Node Type Hardware Skewing

jd1337 · November 24, 2016, 12:08am

Hi Guys,

Looking to further my foray into elasticsearch as we are pretty happy with our small scale tests.

As I will be moving into production (running in AWS on EC2) I am looking to make sure I have architected correctly. Part of my issue is that I don't really understand what the node descriptions mean for their hardware requirements - https://www.elastic.co/guide/en/elasticsearch/reference/current/modules-node.html

For master only nodes (of a small cluster) I am looking at having 3, starting with the t2.medium version as it doesn't appear that the Masters do a great deal when using a small cluster. When I need to increase my cluster size in the future I can increase the size of the master nodes. If i was to increase the size of these node, would they be skewed more towards greater RAM, CPU or somewhere in between (C4, M4 or R3)?

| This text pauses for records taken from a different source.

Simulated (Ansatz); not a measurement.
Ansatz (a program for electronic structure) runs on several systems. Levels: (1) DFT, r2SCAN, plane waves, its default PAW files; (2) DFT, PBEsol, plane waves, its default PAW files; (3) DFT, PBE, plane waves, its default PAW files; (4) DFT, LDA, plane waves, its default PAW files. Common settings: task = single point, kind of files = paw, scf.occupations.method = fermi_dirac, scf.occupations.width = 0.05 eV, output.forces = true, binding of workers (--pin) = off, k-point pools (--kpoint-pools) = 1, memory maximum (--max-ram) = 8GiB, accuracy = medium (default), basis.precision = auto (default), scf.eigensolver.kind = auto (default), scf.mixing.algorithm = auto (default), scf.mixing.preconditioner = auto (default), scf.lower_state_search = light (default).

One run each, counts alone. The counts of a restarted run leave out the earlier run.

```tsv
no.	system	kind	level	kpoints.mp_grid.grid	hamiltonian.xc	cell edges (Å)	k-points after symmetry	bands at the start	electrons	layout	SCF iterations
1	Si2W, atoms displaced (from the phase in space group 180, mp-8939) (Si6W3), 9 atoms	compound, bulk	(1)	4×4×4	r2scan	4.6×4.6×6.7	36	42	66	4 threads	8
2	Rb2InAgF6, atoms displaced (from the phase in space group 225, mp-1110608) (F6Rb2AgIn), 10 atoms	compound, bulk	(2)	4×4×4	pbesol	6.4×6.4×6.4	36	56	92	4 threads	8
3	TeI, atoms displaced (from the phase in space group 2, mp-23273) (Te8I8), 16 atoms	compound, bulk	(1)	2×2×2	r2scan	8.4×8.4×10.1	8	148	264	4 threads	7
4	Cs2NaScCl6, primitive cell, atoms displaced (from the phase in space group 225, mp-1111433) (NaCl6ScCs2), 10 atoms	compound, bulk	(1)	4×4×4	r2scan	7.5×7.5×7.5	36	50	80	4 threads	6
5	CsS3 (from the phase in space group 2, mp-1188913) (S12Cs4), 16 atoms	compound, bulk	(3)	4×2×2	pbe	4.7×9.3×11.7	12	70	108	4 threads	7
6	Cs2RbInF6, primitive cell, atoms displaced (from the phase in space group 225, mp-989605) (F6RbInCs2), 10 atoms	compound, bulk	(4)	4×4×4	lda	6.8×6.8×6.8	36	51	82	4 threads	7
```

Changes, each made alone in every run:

For Data + Client Nodes I am looking at starting with 2 Nodes of r3.xlarge. I wouldn't imagine that I wouldn't see much of a benefit in Client only nodes at the moment.

In the future however, would a Data only Node be skewed more towards greater RAM, CPU or somewhere in between (C4, M4 or R3)?

Ditto for Client Only Node.

My workload is heavily skewed towards search / aggregations rather than data ingest.

TL;DR
Should the following node types use M4, R4 or C3 instance types in AWS
Master
Data
Client

Cheers

warkolm · November 24, 2016, 1:43am

Master nodes would likely need more memory more than anything, and only if cluster state is large. CPU speed is more a factor than number of cores, as the operations a master node does on the cluster state are single threaded.
Client nodes need memory and CPU, not disk.
Data nodes need CPU, memory and disk.

So maybe go with m4 for master, c3 for client and r4 for data. But you could probably get away with c3 for data and client.

jd1337 · November 30, 2016, 3:57am

Is the Master CPU usage constant or does it fluctuate, from the AWS Docs "T2 instances are designed to perform as if they have dedicated high speed Intel cores available when your application really needs CPU performance, while protecting you from the variable performance or other common side effects you might typically see from over-subscription in other environments.".

Is there are general Index / Shard / Size to Master RAM ration or formula?
I will have millions of documents, hundred of indexes and thousands of shards? Should I be aiming at 4GB/8GB/more ram on the Masters?

So at present I'm leaning towards (TBD based on the above questions)
Master: t2.medium x3
Client: C3.large x2
Data: r3.xlarge x2

system · December 28, 2016, 3:57am

This topic was automatically closed 28 days after the last reply. New replies are no longer allowed.